Originally published in April 2021, but still feels relevant
Much to my own surprise, a number of people have been asking me lately how they should approach working in Developer Relations. After listening to the excellent Twitter Spaces Panel the other day, I was inspired to write down some of my thoughts on how people can refine the craft of working with their Developer Community. I hope this advice is as valuable for someone considering moving into DevRel as it is for a seasoned practitioner.
It’s important to say though, this is less me prescribing the perfect formula of being a Developer Advocate / Community Manager / pick your DevRel title, and more about what works for me, because I am far from perfect at this and have actively been trying to improve what I do. In fact, the mere writing of this is part of my process, which leads me to my first suggestion.

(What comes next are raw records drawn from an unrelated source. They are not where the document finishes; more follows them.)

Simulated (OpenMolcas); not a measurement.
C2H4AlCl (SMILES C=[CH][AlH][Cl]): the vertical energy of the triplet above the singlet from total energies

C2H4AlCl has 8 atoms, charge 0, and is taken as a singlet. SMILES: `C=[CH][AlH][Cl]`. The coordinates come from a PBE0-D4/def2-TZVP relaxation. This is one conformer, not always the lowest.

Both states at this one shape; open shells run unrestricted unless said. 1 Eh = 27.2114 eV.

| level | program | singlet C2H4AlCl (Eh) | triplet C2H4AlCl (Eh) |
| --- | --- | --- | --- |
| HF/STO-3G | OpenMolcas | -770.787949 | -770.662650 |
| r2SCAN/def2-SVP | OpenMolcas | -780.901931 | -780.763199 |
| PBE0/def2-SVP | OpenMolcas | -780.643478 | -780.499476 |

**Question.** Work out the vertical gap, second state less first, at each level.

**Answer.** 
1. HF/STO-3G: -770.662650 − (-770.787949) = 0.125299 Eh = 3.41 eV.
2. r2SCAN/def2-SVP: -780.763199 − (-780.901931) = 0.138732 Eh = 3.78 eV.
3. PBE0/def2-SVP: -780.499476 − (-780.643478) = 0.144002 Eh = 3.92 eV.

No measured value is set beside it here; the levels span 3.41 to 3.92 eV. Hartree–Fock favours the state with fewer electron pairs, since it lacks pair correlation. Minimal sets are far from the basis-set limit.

What this looks like for you depends on the medium you feel most comfortable with. Some people like to write blog posts or books, others want to stream on twitch or pre-record a presentation. And some people want to churn out sample code. Whatever works. What’s important is building a better creative muscle.
Think of it like getting healthy through running. It doesn’t matter how long you run, it’s about lacing up, getting out there and forming a habit. In this case, the habit is content creation.
For me, the easiest thing tends to be written pieces. Every time I have an idea for some content, I immediately take out my phone and write it down. I’ll revisit and refine it until I have the bones of something to work with, then I’ll publish.
So write a bit, don’t worry about word count or over refining it. Just write something and share it. Next time you can write a bit more. And the time after that, and the time after that, and so on.
Soon you’ll find yourself writing/recording so much that you’re needing to edit it down, and isn’t that a great position to be in?
I believe that in order to succeed in Developer Relations, you might not need a formal software education, but you do need to have a thirst for learning. You should be trying out new technologies regularly, even if they’re not 100% related to the platform you work with.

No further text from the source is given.